Evaluating Medium-Duty Truck Alternative-Fuel Technologies

Today’s market is awash in alternative -fuel options­ — from biodiesel to natural gas to electricity to propane autogas. While each has clear advantages for use in medium-duty (Class 4-7) trucks, they also have disadvantages. The key to getting the right menu of fuel sources is to understand their advantages and disadvantages, weigh them, and make a decision based on a fleet’s needs. The following is an overview of the leading alt-fuel technologies in the medium-duty market spotlighting each option’s benefits, drawbacks, and potential future as fleet fuel sources. 

Biodiesel is a clean-burning alternative renewable fuel produced from vegetable oils (such as soybeans), animal fats, and yellow grease (recycled cooking oil from restaurants). The term “biodiesel” technically refers to the pure fuel (100-percent biodiesel or B-100) before blending with diesel fuel. Biodiesel “blends” are labeled in terms of percent biodiesel. For example, B-5 is a blend of 5-percent biodiesel and 95-percent diesel. 

Reduced emissions. According to the U.S. Environmental Protection Agency (EPA), B-20 biodiesel blend cuts unburned hydrocarbons by 20 percent, carbon monoxide by 12 percent, and particulate matter by 12 percent, compared to conventional diesel. 

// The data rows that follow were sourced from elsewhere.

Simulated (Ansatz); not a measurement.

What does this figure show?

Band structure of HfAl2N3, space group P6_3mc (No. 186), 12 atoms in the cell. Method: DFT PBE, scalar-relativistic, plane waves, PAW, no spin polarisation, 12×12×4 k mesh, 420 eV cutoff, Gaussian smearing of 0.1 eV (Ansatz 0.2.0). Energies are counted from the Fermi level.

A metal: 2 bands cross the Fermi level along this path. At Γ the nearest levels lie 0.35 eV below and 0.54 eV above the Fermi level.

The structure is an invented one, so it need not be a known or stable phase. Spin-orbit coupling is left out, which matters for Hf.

Low initial investment to “go green.” Biodiesel operates in conventional diesel engines with few, if any, modifications and is distributed using today’s infrastructure, enabling fleets to keep spare parts’ inventories, leverage central fueling stations, and utilize skilled diesel mechanics, which keeps costs low.

Growing original equipment manufacturer (OEM) acceptance. All major automakers and engine manufacturers in the U.S. accept the use of at least B-5.

“Now more than 60 percent of those companies also support B-20 or higher blends, making it easier for fleets to use biodiesel blends in their vehicles with confidence,” said Jennifer Weaver, OEM outreach and education specialist for the National Biodiesel Board (NBB).

Fuel infrastructure and cost. Currently, there are more than 3,600 retail and distributor outlets for biodiesel in the U.S. Biodiesel distributors also deliver fuel to fleets’ own central fueling tanks nationwide. The federal biodiesel tax credit and numerous state incentives help to bring the cost of biodiesel in line with petroleum diesel. 

“However, in order to guarantee the most efficient, widespread, and cost-effective distribution of biodiesel over the long term, more biodiesel will need to be transported via pipeline,” Weaver said. “There is already one U.S. pipeline actively transporting biodiesel blends, and substantial research is currently underway with the pipeline and petroleum industries to enable greater biodiesel distribution via pipeline in the future.”    

Fuel quality. Biodiesel that does not meet strict quality standards can diminish engine performance, clog filters and injectors, and cause numerous other costly repairs. While this is a concern at the moment, high-standard biodiesel is being produced.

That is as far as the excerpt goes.